Compare Word Frequency Between Groups - WordStat Text Analytics
The WordStat text analytics software has many great features that allow you to investigate trends in your text data. A recently added feature to WordStat are Deviation Tables. This is a table that will highlight words that are used more and less frequently depending on the group who wrote them.
For example, you have a set of speeches written for different presidential candidates. You load these speeches into WordStat, assigning each speech to the appropriate candidate. You then run your analysis and bring up a deviation table. This table will give a list of words that are used frequently by each candidate, as well as a list of words that are not used very much. For example, one candidate has the word crime in their less frequently used list. This indicates they are focussing on crime less than the other candidates who are using that word more frequently. The same candidate has the word economy in their more frequently used list. This indicates they are focussing on economy more than the other candidates who use that word less frequently.
Worked Example - Casey Next
Casey is a council municipality in the south-east of Melbourne, the capital city of the state of Victoria, in Australia. In 2016 the City of Casey ran a short survey called Casey Next, aimed at engaging the community and identifying areas for improvement. This example takes a quick look at the results of that survey. The WordStat project files are linked in the zip file below, along with the original survey data.
Multiple questions were asked, however for this example we are going to look at the answers to the question "If you had the power to change just one thing in the City of Casey what would it be?" Once my data is loaded into WordStat, I click the Analyze button at the top of the WordStat screen (button shown below).
I select the text variable CHANGE_1 on the left select list, and I select all the group variables from the right select list. I then click the RUN EXPERT MODE button. The selections box is shown below. If you are analyzing the data for the first time and you do not already have a categorization dictionary, you will get asked to select an exclusion list. Select English, as this is the language used in the survey.
WordStat will open on the Text Processing tab. Select the Crosstab analysis tab from the menu list across the top of the program.
Once you are in the Crosstab tab you can access the deviation table. To open a deviation table, first select the group variable you are interested in from the With: drop-down list in the top left of the screen. I am going to select the WARD variable to start.
Then to load the deviation table, click the +/- button, located next to a set of other buttons, across from the Statistic: drop-down menu. The button is shown below:
Now we can see the deviation table.
This table is shows that residents of the Edrington ward mentioned improving public transport and traffic congestion more frequently than residents in other wards. The Edrington residents also talked less about Cranbourne than other wards. Cranbourne is a suburb of Melbourne that is largely within Casey's jurisdiction. The ward boundaries have changed since this survey was taken, but we could suppose that before the boundary change Edrington did not cover any of the Cranbourne suburb. Therefore, its residents had less reason to talk about it.

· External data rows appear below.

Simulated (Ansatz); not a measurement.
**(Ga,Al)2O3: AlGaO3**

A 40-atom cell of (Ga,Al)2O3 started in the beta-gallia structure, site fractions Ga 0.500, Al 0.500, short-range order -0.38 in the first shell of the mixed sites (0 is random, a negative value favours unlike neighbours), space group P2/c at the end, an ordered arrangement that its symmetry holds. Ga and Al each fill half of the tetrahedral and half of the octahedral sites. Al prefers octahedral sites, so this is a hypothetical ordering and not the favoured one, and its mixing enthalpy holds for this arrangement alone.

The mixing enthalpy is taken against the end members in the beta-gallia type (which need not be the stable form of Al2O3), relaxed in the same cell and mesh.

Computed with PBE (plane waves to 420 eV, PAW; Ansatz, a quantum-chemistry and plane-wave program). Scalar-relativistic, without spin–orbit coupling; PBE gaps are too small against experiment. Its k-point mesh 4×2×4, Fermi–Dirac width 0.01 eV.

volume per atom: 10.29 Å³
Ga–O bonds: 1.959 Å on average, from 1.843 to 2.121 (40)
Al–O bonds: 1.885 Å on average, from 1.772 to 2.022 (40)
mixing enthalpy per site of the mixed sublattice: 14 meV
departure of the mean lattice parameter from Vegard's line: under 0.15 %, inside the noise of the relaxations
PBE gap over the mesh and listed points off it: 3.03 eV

Looking at the rest of the table, residents of the Four Oaks ward mentioned community more than other wards. If we take the survey question into account, we could imply that these residents are most interested in an improved community experience. The residents of the Mayfield ward mentioned crime and infrastructure(trains, schools, parking), which implies these residents are most concerned with having less crime and better infrastructure. The residents of the River Gum ward mentioned people and parks more frequently, and transport, housing and congestion less frequently. This suggests those living in River Gum are more satisfied with traffic congestion and public transport than those in other wards.
The residents of the Springfield ward mention rates change more frequently, indicating they believe their rates are too high. From this you could imply the residents of Springfield are more affluent than those in other wards, given this is their main concern. Those who listed Visitor as their ward do not live in the City of Casey. Visitors mentioned free community transport more than any residents. Finally residents of the Balla Balla ward mentioned housing more frequently than the other wards, and were less concerned about improving community and parking.
The suburb of Cranbourne was mentioned more frequently by residents of Mayfield and Balla Balla, and less frequently by residents of Edrington, River Gum, and Springfield. From this you could determine that the suburb of Cranbourne was mostly within the boundaries of the wards Mayfield and Balla Balla.
Now let's see what the breakdown is by GENDER. To do this I close the deviation table, change the With: drop-down menu from WARD to GENDER, and click the deviation table button again. This gives me the following deviation table by gender:
From this gender breakdown, we can see that females mentioned parking more frequently, indicating they would like more places to park within the City of Casey. Parking was mentioned much less by males. There are a number of reasons why this might be the case. It is possible that more females work within the City of Casey, compared to more males who work outside Casey. In this case parking within Casey would not be as much of a concern for males. Perhaps more males use public transport than females and so do not need parking at all. It could also be that more females are responsible for shopping and pick-up/drop-off of kids at school or other activities, meaning they are more reliant on parking throughout their day and will therefore pay more attention to parking availability. Further investigation would be needed to clarify why parking is much more of an issue for females in this survey.
Females were much less concerned about public transport and roads, and males were much more concerned about this. This would suggest that males may use public transport more than females. Those who did not specify a gender (Prefer not to say) were most concerned about park facilities. The word change should probably be added to the exclusion list, since it is part of the survey question.
Deviation tables are useful for identifying differences between groups. It is especially useful for survey data such as this, to give a good indication of how to focus council efforts between wards and for different demographics.